Bob Dylan performed at Stephens Auditorium with pure rock and soul

Bob Dylans performance Wednesday at Stephens Auditorium will mark the singer-songwriters fifth performance at the venue. As part of his Never Ending Tour stop in Ames, Dylans setlist will bring out 19 songs from his career of over 50 years.

Courtesy of Wikimedia Commons

Bob Dylan’s performance Wednesday at Stephens Auditorium will mark the singer-songwriter’s fifth performance at the venue. As part of his “Never Ending Tour” stop in Ames, Dylan’s setlist will bring out 19 songs from his career of over 50 years.

Gabby Lucas

Bob Dylan had Stephens Auditorium filled to the brim for his Wednesday night show. 

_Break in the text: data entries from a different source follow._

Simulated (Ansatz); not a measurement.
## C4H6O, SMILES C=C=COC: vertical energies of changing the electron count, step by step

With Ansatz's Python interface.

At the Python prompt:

Dylan, known for changing things up when he performs live, provided a long, lively set filled with rockabilly and blues renditions of his classics. He predominantly played songs from his albums “Time Out of Mind,” “Highway 61 Revisited” and “Tempest,” with the setlist predominantly containing songs from his electric catalog. 

Dylan may have began the show with a stoic and serious tone, but the audience still refused to sit down when he and his band opened with a livelier, more guitar-heavy rendition of “Beyond Here Lies Nothing.” The song contained a mean amount of fiddle from band member Donnie Herron and a whole lot of icy soul from 78-year-old Dylan.

As the show progressed, Dylan began to get into the groove. A highlight of the show was the performance of “Highway 61 Revisited,” which had the typically quiet and reserved audience cheering throughout the entire song. His aging voice is somewhat reminiscent of Tom Waits’ when heard live, which added a captivating layer of mysterious surprise to the performance and fit the genre perfectly.

The roots-rock rendition featured a growling performance full of swagger, saloon-style piano pounding and guitar licks almost reminiscent of surf rock. The blend of psychedelic rock, jump blues and outlaw country carried throughout the show was a perfect storm sounding uniquely modern with old-school attitude – ladled with harmonica solos, of course.

Another highlight of the night was Dylan’s rendition of “Make You Feel My Love,” which caught everyone by surprise. He peeled the vibe of the show back a bit and took a much more romantic, rhythm-and-blues approach to his 1997 classic that made the audience want to softly sway along.

Dylan and his band continued their formula of “banger, mellow, repeat” throughout the night. Tracks like “Early Roman Kings” and “Thunder on the Mountain” contained uproarious energy from the performers, with lots of retro flavor from guitarists Bob Britt and Charlie Sexton and drum fills laid on thick by Matt Chamberlain. Tracks like “Girl from the North Country” and “Lenny Bruce” were slow, driving ballads with a punch that had the audience outbursting with emotion.

Bob Dylan ended the show with a brawling, honky-tonking, rock-and-rolling, blues-oozing rendition of “Gotta Serve Somebody” before encoring with “Ballad of a Thin Man” and “It Takes a Lot to Laugh, it Takes a Train to Cry,” leaving the audience utterly speechless as he and his band took a bow.